Over 600 Canadian firms are present in India and more than 1,000 companies are actively pursuing business in the Indian market. The two countries have also been working on co-operation in sectors such as mining of critical metals, education and skilled labour. Canada also has a large Indian diaspora, with close to 1.6 million Persons of Indian Origin and 700,000 non-resident Indians calling it home.
India also imports masoor dal (red lentil) from Canada. With retail inflation in pulses remaining in double digits in the country, India may have to continue relying on imports from Canada to ease domestic supplies. Retail inflation in pulses was at 13.04 per cent in August.

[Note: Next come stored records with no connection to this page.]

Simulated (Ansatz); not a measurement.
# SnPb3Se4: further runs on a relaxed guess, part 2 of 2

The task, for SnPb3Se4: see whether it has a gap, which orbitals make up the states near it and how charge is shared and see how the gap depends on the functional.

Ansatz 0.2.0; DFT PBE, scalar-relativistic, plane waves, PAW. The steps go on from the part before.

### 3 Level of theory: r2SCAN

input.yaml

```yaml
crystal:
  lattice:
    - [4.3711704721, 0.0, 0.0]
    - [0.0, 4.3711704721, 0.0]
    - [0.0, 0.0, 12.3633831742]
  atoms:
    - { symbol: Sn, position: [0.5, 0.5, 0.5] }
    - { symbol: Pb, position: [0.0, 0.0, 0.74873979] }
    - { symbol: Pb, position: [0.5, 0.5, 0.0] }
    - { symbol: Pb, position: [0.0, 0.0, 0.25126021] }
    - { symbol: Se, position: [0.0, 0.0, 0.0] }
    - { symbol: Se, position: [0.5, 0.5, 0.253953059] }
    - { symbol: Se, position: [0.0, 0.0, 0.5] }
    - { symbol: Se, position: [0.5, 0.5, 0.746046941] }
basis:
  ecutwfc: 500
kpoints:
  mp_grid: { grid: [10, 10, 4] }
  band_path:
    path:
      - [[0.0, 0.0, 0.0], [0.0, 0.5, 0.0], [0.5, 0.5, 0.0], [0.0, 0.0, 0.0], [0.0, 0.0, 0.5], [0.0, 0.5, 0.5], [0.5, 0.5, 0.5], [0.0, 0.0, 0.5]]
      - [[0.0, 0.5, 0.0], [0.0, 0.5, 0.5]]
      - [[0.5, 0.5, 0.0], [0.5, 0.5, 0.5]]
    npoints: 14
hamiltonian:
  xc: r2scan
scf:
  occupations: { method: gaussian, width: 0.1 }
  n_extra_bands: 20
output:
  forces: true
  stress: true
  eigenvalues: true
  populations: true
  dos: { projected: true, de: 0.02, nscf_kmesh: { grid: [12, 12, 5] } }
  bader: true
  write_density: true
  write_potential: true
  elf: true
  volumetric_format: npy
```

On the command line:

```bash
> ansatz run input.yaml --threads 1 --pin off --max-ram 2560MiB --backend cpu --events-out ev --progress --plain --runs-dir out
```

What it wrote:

For now, it seems to be business as usual between the two countries in terms of trade, despite developments like the suspension of visa services for Canadians by India, and travel advisories put out by both nations.
The Competition Commission of India on September 20 approved some investments by Canadian entities, including the proposed acquisition of additional unit holding in Highways Infrastructure Trust and equity stake in Highway Concessions One Private Limited by 2452991 Ontario Limited and 2743298 Ontario Limited, respectively; both are controlled by the Ontario Teachers’ Pension Plan Board.
There is also optimism that India’s trade talks with other countries such as the UK will continue, although the UK is a close ally of Canada and part of the Five Eyes intelligence alliance. Until now, the free trade agreement (FTA) talks between the UK and India remain unaffected. Britain’s Business and Trade Secretary Kemi Badenoch recently said the two countries are very close to achieving a mutually beneficial FTA.
Economists agree that given the strong economic relationship and people to people connect between India and Canada, trade ties between them are unlikely to be disrupted. Nagesh Kumar, Director of Institute for Studies in Industrial Development, points out that trade is driven by mutuality of demand and supply, despite the hiccups caused by some issues in the past related to Sikh extremists.
“This is perhaps the first time that India-Canada relations have sunk to such a low. I expect ongoing trade to not be affected significantly unless something more serious happens,” he says.
However, he notes that the pause in the trade talks is likely to have some impact on overall sentiment as businesses might choose to be more cautious about any future expansion plans. Trade policy specialist Samridhi Bimal also points out that the recent developments are worrisome, but they are unlikely to have a significant impact on economic relations.
“Khalistan has been a long-standing issue but it has not impacted trade between the two countries until now. The pause in trade negotiations is a temporary hiccup and should not be seen as a full stop. The two countries share strong economic ties, which should work as an incentive for them to work on a peaceful resolution,” she says.
Clearly, breaking off trade ties will be in neither country’s interest, but how soon a speedy resolution materialises will be crucial in the backdrop of the global slowdown and the ongoing war in Ukraine that has already dampened the economic outlook for most countries.